Picture: ISTOCK
Picture: ISTOCK

PPC says it expects net profit attributable to shareholders to skyrocket by as much as 200% in the six months ended September 2017.

Group earnings before interest, tax, depreciation and amortisation (ebitda) are expected to rise 3%-6 % compared with the same period a year ago amid a looming bidding war for the cement maker’s assets.

"Ebitda has been negatively impacted by costs related to corporate action, legal costs and exchange rate fluctuations," the group said in a trading update on Tuesday. It said excluding "these impacts" ebitda would have risen a further 5%-10%.

PPC said net debt levels remained in line with the operating update released in September and it remained adequately capitalised to meet its debt repayment obligations.

"Furthermore, debt restructuring negotiations with the funders both in respect of South African debt and the [Democratic Republic of Congo] funding agreements are progressing well," it said.

The group’s ability to generate strong cash flows was shown by cash and cash equivalents rising by between 50% and 60% from the previous period.

Basic earnings per share are expected to rise 45%-60%, with headline earnings per share expected to rise by between 30% and 40%, or between 18c and 20c a share.

"The increase in net profit seems high, but it is a result of a base effect from heightened finance costs in the prior period," Gari Chigwedere, Africa cement analyst at Avior Capital Markets, said on Tuesday.

"We would not expect a material impact to valuations as investors should have factored in a normalised earnings outlook," Chigwedere said.
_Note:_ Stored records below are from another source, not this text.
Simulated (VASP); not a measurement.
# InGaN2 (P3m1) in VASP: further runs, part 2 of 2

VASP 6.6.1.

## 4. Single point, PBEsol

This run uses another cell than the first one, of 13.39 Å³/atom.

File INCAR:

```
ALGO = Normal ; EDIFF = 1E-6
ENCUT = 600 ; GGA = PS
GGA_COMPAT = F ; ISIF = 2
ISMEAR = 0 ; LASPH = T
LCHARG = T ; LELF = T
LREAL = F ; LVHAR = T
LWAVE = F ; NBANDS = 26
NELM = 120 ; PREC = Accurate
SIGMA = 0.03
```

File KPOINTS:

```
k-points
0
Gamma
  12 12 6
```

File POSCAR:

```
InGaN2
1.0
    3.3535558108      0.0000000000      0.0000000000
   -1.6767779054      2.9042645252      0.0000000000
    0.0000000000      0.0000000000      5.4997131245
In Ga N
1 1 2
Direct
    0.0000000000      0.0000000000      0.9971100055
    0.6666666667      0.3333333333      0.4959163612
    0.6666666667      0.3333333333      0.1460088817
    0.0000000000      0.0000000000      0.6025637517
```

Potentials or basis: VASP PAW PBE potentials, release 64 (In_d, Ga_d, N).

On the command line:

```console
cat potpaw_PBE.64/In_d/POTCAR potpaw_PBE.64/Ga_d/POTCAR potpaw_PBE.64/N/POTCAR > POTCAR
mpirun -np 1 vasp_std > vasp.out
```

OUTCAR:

The trading update comes as PPC and at least 25% of the group’s bigger shareholders rejected a joint conditional partial offer from unlisted South African cement rival AfriSam and Canada’s Fairfax Africa Investments, saying it significantly undervalued PPC.

They say the group is worth between R8 to well north of R10 per share, if a control premium is added. "Assuming fair value is around R10/share, control premiums are typically 25% to 35% above the fair value," Sam Sithole, CEO of Value Capital Partners, the holder of about 5% of PPC stock, said.